LensDriver is an interface which allows developers to integrate query processing engines into Lens.
Responsibilities of a Lens Driver:
- Provides query estimate
- Execute queries - need to support both blocking as non blocking execute calls.
- HQL to * mapping - convert HQL to query language understood by the backend engine.
For example JDBC driver has a columnar rewriter which converts HQL to ANSI SQL and does some optimizations required by InfoBright
- Provide in memory and persistent result sets
Adding a new Driver for a new query processing engine :
For adding a new driver, we need to consider all the following things.
- estimate implementation - estimate should at least do semantic validation. Actual cost estimate can be symbolic. For example currently we assume JDBC cost to be zero and Hive cost to be 1.
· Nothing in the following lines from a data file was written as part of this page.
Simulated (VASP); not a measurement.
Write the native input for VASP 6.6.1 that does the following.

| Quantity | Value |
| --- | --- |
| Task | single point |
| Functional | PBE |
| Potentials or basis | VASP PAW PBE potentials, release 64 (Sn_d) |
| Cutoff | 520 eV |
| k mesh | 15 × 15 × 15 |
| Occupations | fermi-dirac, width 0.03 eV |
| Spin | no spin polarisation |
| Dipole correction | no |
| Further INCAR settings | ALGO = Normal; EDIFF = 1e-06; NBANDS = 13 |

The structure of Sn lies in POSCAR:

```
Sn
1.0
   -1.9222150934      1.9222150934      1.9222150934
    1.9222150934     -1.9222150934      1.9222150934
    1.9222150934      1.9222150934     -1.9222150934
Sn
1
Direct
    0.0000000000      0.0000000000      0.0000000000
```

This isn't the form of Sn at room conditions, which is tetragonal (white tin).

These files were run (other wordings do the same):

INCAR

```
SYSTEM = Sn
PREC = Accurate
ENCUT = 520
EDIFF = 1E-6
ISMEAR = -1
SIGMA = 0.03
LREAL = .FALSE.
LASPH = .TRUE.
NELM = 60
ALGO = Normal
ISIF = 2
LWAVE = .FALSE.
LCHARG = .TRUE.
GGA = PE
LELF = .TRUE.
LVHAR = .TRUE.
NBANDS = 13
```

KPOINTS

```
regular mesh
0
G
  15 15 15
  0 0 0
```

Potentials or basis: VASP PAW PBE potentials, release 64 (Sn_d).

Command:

- does backend support HQL? If no, you will have to translate HQL to appropriate query language
- does backend support async execution of queries? If no, driver should handle that
- is there a get status API
- result set implementation -
Is it possible to persist result set to HDFS?
Is it possible to stream the result set instead of loading entirely in Lens memory?
- What happens when the backend engine goes down while Lens is running? Is there a way to recover queries?
- Does engine support cancel query? If not, what would happen to abandoned queries?
- Mapping of driver query statuses to Lens query statuses
- If Lens restarts while the backend engine is still running, is it possible to recover queries if you have a reference to the remote query?
- Do we need to maintain connections per user?
- Do we need to pool connections?
- Do we need a separate pool for estimate queries?
- Connection thread safety?
Drivers usage in Lens:
QueryExecutionService in lens loads drivers at initialization time. Driver lifecycle is managed by query service.
Driver state is persisted by query service. Not all drivers need persistent state, so it depends on the query engine. If driver needs to persist states across restarts, then it should implement writeExternal and readExternal properly.
Query execution workflow:
1. Submit query to query queue
2. Query submitter thread 'takes' from the queue
- Rewrites query for each driver
- Ask for cost estimate to each driver
- Select driver with minimum cost (driver selector)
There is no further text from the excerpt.